Admission to this course is restricted to second-year BA students in Philosophy enrolled in the BA Plus-traject.
The course will provide a comprehensive overview of the most famous dualisms in the modern Philosophy of Mind. The course aims to develop knowledge and understanding of the main arguments behind each of the positions, explore the central themes in the writings of contemporary philosophers of mind dealing with these topics, and explore the viability of different proposals for thinking about the mind and cognition. The course will further the understanding of the students by situating the mentioned debates in phenomenology and evolutionary psychology.
The student who has successfully completed the course will have the knowledge of:
the main theoretical positions of current philosophers of mind (Fodor, Putnam, Davidson, Churchland, Clark, Chalmers, Nagel Dennett, Noe, Hutto, Gallagher);
how the positions interact (forming dualisms);
the context in which the positions arose (Cartesian dualism, behaviourism, cognitivism);
the main criticisms of these positions;
how the positions in philosophy of mind relate to other types of philosophy (phenomenology) and inform other fields (evolutionary psychology).
The student who has successfully completed the course will be able to:
critically evaluate the proposals by producing arguments, backed by reasons (based on considering appropriate objections and anticipating possible replies/consequences);
demonstrate knowledge and understanding of the main philosophical proposals about mind and cognition;
develop group presentation skills in tutorials by preparing in small groups Power Point presentations about the assigned reading, as well as practice giving feedback to students who present.
See Collegeroosters Wijsbegeerte 2015-2016, BA Wijsbegeerte (BA Plus-traject), tweede jaar.
Mode of instruction
For the tutorials students will be divided in two groups to have 1 hour of tutorial each week. Every fortnight one group of 2-3 students will run the tutorial session. They will be expected to prepare a short presentation on the reading material and lead the discussions. Other students will be expected to evaluate the presenting students, guided by an evaluation form that will be provided by Blackboard. The group presentations will not be graded. Overall there will be 6 tutorials led by the course leader, 6 tutorials led by the student groups, and 2 tutorials that will focus on preparing the midterm paper and revising for the exam.
Total course load (5 EC x 28 hrs): 140 hours
Attending lectures: 14 × 2 hours = 28 hours
Attending tutorials 14 × 1 hour = 14 hours
Final written exam: 3 hours
Time for studying the compulsory literature: 12 × 5 hours/week) = 60 hours
Group tutorial preparation: 5 hours
Time for writing the midterm paper: 30 hours
Midterm paper (max. 3500 words): 40% of the grade
Final (written) exam: 60% of the grade
The student presentations during the tutorials will not be graded but are a mandatory requirement for taking the exam.
Students can only miss two lectures out of fourteen in order to pass the course. If you miss more, confer with the teacher about possibilities for compensating the missed classes.
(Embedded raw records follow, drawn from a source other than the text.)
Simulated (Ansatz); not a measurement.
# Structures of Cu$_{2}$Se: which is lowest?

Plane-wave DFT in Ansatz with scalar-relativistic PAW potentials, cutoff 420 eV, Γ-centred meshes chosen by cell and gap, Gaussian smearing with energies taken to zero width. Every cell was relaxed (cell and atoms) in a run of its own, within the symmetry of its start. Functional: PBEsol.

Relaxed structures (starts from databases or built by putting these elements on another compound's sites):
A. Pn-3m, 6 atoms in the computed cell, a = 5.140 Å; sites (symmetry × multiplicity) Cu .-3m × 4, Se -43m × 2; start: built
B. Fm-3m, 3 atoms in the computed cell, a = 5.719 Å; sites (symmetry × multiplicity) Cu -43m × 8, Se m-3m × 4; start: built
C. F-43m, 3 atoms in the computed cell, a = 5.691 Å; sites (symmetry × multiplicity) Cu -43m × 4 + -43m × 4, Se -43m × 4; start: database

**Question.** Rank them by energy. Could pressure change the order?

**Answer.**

One resit will be offered, covering the entire course content. The grade will replace previously earned grades for subtests. Students who have obtained a satisfactory grade for the first examination(s) cannot take the resit.
Class participation and practical assignments (presentations) are mandatory requirements for taking the resit.
Blackboard will be used to provide access to reading material, and to share notes and additional material with students, such as a template of how to give feedback to student presentations, as well as weekly guiding questions to facilitate reading of the assigned material.
Students will be expected to read the assigned material in advance of the relevant lectures. They will be additionally provided with guiding questions that facilitate reading the assigned material.